Vee vill ask the kvestions !!!

Hans , when I sent that email that you never received , I promised we would get you learning humour . You really are not trying hard enough .

And those poor buggers that you were trying to teach , my sympathies to them .I wonder how many have lost bits of themselves since ?

Mike . Heavily edited .

Mike Morgan said:
................................

And those poor buggers that you were trying to teach , my sympathies to them .I wonder how many have lost bits of themselves since ?

Mike . Heavily edited .


Don’t feel too sorry for them, they probably got shuffled off to administration, into procurement or some other such “position” where they couldn’t interfer with practical learning.

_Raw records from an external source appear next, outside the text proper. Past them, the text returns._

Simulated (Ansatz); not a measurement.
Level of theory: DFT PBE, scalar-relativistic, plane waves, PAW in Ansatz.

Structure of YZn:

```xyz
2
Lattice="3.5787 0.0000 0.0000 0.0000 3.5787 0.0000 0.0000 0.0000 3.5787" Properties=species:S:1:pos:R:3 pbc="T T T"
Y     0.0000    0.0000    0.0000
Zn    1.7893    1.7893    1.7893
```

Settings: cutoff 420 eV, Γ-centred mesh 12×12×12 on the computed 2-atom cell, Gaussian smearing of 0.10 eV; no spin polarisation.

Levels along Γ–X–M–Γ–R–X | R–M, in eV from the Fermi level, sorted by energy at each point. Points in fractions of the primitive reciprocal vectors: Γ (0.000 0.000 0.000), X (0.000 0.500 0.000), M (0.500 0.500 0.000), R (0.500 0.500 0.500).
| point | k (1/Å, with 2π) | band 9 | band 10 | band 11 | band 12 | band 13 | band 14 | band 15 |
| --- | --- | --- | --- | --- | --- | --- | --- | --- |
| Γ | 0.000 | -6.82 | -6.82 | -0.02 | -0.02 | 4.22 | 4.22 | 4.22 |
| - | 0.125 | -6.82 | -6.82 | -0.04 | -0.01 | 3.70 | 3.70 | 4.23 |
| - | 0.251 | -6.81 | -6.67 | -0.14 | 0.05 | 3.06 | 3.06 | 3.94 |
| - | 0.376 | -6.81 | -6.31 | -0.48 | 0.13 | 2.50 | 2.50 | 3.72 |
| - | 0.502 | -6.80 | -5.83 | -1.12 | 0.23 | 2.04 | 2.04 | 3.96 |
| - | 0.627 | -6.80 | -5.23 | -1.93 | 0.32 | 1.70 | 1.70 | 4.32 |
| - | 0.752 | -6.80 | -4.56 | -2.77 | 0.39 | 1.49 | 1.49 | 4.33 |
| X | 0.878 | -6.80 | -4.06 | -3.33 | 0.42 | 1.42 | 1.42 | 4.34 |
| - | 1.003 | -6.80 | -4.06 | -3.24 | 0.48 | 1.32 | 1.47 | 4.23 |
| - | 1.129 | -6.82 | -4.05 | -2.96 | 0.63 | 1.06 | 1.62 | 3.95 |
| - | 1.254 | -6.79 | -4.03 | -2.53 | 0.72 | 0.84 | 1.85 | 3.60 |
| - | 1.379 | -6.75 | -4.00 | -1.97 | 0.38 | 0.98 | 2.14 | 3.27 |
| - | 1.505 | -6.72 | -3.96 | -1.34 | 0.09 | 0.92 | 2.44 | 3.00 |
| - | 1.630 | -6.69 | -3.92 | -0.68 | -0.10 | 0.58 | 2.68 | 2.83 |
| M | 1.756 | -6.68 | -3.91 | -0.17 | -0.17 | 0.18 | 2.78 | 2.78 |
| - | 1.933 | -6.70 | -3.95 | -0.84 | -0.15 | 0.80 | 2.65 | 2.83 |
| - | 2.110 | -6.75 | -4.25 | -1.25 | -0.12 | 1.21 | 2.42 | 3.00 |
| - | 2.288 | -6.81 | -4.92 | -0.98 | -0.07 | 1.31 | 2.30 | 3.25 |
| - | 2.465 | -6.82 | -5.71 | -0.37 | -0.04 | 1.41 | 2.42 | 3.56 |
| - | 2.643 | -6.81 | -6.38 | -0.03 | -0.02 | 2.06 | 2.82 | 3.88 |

The only thing they were missing when I met them (strictly my opinion) was some technical savvy on the practical level and the ability to absorb everyday common concepts which weren’t couched in complicated formulae. You know stuff that one shouldn’t have to explain more than once. :wink: :slight_smile:

HJ

counting his fingers, toes and all his blessings (just to make sure) while having another good chuckle!

Hey, you’re both wrong! Plastic is the best to practice on. Enough out of you two hacks. My 5 years of losing body parts (enough to make Frankenstien) gives me superior knowledge and the sooner you realize…

Here in the UK we call it “Millwrights Fingers” .

Mike

gloria & david said:
.....................................

Anyway, I’m hoping that someone will be able to suggest bar stock, etc that they’ve had good results with turning wheels, any mistakes that they’ll admit to, or any tips they’re willing to pass on…
Everything’s appreciated.
Thanks again.

Dave…


Dave,

When you’re done turning the test piece and snugged up the gibs, adjusted the split nuts (hopefully you have them on that lathe), take a piece of bar and turn any diameter for the max. distance that lathe allows you on the longitudinal travel. That’s good for checking the alignment of the headstock to the bed. If it’s tapered the headstock could be out in either plane.
Next clamp a large piece and face the end of it, that will tell you if the cross slide is perpendicular to the spindle/headstock and the bed.

For an emergency stop you could mount one of those large, locking mushroom buttons on the support bench. That way you can hit it with your hand or even with your body.

Marc Bergmueller said:
Hey, you're both wrong! Plastic is the best to practice on. Enough out of you two hacks. My 5 years of losing body parts (enough to make Frankenstien) gives me superior knowledge and the sooner you realize...
Hey Marc,

You lucky duck! :smiley: :smiley: At least you’re still able to use a keyboard. :wink: :slight_smile:

BTW I wasn’t writing about practising, more interested to find out “how good is the lathe?” and for that one does certain tests. What one does with the results is a different story, :wink: :slight_smile: usually it’s “a bit of work” to get things properly aligned.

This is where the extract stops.